On Aug. 26, UT will launch its new 24-hour channel, the Longhorn Network, and that has the rest of the Big 12 conference antsy. At the center of the storm are concerns over whether UT will hold an unfair recruiting advantage by televising high school football games and the other members’ hesitance at possibly having one of their conference games broadcast on the LHN.

When the Longhorn Network was announced, two of its biggest draws were that there would be high school games aired, as well as one UT conference game that would be deferred from either ESPN, who is partnering with UT on the network, or the Big 12’s TV deal with Fox. Of course, it’s obvious why a team would have a problem with playing a game on their opponent’s network. I myself am loathe to watch any Rangers game in which I cannot hear the sweet poetry of Tom Grieve. But money can, and probably will, alleviate any discomfort of whichever team draws the short straw each year.

What’s trickier are the high school games. On Thursday, Texas A&M president R. Bowen Loftin told the Houston Chronicle that “high school games are very problematic…NCAA rules are extremely directed at recruiting functions. … If we have an unequal playing field for various schools, that we think is a problem. That creates uncertainty.”

The issue is just how much of an advantage it might give UT. Certainly the ability to target games featuring UT recruits (something ESPN execs have confirmed they plan on doing) would seem to boost UT in the process. But wouldn’t the games with the best players, and the ones UT is clearly going after, be the ones that people watching the Longhorn Network be interested in seeing in the first place? It’s a sort of circular logic which shows just how muddy this marriage between UT and ESPN might become.

What’s more, there is a dearth of NCAA legislation on the matter, which only compounds the issue for UT to remain compliant as well as figure out just how much weight is behind the complaints. Of course, there is also the argument of how much impact, if any, would constitute unfairness. After all, UT is already the big player in the region, and it seems difficult to improve on top five recruiting classes year in and year out.

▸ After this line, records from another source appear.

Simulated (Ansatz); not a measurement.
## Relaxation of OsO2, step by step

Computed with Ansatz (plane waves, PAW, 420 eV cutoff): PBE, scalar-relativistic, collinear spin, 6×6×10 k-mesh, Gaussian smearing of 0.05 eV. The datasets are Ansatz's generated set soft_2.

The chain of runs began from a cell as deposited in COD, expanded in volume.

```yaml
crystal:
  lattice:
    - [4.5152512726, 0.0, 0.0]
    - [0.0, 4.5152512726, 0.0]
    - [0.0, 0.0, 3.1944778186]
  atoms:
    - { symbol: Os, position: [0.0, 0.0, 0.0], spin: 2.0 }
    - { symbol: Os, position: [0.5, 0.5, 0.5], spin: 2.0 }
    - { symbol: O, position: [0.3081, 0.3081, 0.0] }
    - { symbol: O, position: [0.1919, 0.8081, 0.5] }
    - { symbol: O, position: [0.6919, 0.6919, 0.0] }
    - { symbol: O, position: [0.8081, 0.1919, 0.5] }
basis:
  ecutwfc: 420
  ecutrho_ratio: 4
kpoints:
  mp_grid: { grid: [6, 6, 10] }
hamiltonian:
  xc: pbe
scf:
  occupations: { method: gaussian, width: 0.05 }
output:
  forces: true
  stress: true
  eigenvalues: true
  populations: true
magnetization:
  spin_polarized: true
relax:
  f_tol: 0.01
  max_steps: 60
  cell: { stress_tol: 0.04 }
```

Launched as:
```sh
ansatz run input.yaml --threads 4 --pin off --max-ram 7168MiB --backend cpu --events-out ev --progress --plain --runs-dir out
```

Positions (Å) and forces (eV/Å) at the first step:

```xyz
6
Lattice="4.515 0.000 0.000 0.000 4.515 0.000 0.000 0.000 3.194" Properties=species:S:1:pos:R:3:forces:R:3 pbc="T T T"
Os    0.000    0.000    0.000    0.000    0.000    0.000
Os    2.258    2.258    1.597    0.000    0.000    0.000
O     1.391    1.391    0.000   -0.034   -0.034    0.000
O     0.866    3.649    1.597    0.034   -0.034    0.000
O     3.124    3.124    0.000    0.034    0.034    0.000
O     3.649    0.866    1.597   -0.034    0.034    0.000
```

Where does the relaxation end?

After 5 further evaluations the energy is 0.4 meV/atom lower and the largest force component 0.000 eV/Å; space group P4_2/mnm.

All this came to a head this week when DeLoss Dodds and other UT officials spoke with Big 12 athletic directors and presidents to assure them that the 20-year, $300 million network deal with ESPN would not come at the expense of the rest of the conference. It’s a delicate time considering that only 12 months ago it looked like the Big 12 was going to break up in a whirlwind of supposed super-conferences where UT, OU, Oklahoma St., and A&M would head west to the Pac-10 (now the Pac-12) as Missouri joined Nebraska in the Big 10.

Of course, this didn’t happen and one of the reasons is that the Pac-12 wasn’t willing to give Texas the media power that the Longhorn Network would give them. But the Big 12 was OK with this, so the Big 12 stuck together sans Colorado and Nebraska.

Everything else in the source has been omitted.